Life
Sontag was born Susan Rosenblatt in New York City, the daughter of Mildred (née Jacobson) and Jack Rosenblatt, both Jewish. Her father managed a fur trading business in China, where he died of tuberculosis in 1939, when Susan was five years old. Seven years later, her mother married Nathan Sontag. Susan and her sister, Judith, were given their stepfather's surname, although he never adopted them formally. Sontag did not have a religious upbringing. She claimed not to have entered a synagogue until her mid-twenties.

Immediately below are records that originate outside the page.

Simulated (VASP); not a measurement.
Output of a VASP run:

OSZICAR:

Sontag grew up in Tucson, Arizona, and, later, in Los Angeles, where she graduated from North Hollywood High School at the age of 15. She began her undergraduate studies at Berkeley but transferred to the University of Chicago in admiration of its famed core curriculum. At Chicago, she undertook studies in philosophy, ancient history and literature alongside her other requirements (Leo Strauss, Richard McKeon, Peter von Blanckenhagen and Kenneth Burke were among her lecturers) and graduated with an A.B. Upon completing her Chicago degree, Sontag taught freshman English at the University of Connecticut for the 1951-52 academic year. She attended Harvard University for graduate school, initially studying literature with Perry Miller before moving into philosophy and theology under Paul Tillich, Jacob Taubes, Raphael Demos and Morton White et al. After completing her master of arts in philosophy and beginning doctoral research into metaphysics, ethics, Greek philosophy and Continental philosophy and theology at Harvard, Sontag was awarded an American Association of University Women's fellowship for the 1957-1958 academic year to St Anne's College, Oxford, where she had classes with Iris Murdoch, J. L. Austin, Stuart Hampshire and others. Oxford did not appeal to her, however, and she transferred after Michaelmas term of 1957 to the University of Paris. It was in Paris that Sontag socialized with expatriate artists and academics including Allan Bloom, Jean Wahl, Alfred Chester, Harriet Sohmers and Maria Irene Fornes. Sontag remarked that her time in Paris was, perhaps, the most important period of her life. It certainly provided the basis of her long intellectual and artistic association with the culture of France.
At 17, while at Chicago, Sontag married Philip Rieff after a ten-day courtship. She researched and contributed to Rieff's 1959 study Freud: The Mind of the Moralist prior to their divorce in 1958. The philosopher Herbert Marcuse lived with Sontag and Rieff for a year while working on his book Eros and Civilization. Sontag and Rieff were married for eight years. The couple had a son, David Rieff, who later became his mother's editor at Farrar, Straus and Giroux, as well as a writer.
The publication of Against Interpretation (1966), accompanied by a striking dust-jacket photo by Peter Hujar, helped establish Sontag's reputation as "The Dark Lady of American Letters." Movie stars like Woody Allen, philosophers like Arthur Danto, and politicians like Mayor John Lindsay met her.
Like Jane Fonda, Sontag went to Hanoi, and wrote of the North Vietnamese society with much sympathy and appreciation (see "Trip to Hanoi" in Styles of Radical Will). She maintained a distinction, however, between North Vietnam and Maoist China and the Soviet Union, as well as East-European communism, all of which she later criticized as "fascism with a human face."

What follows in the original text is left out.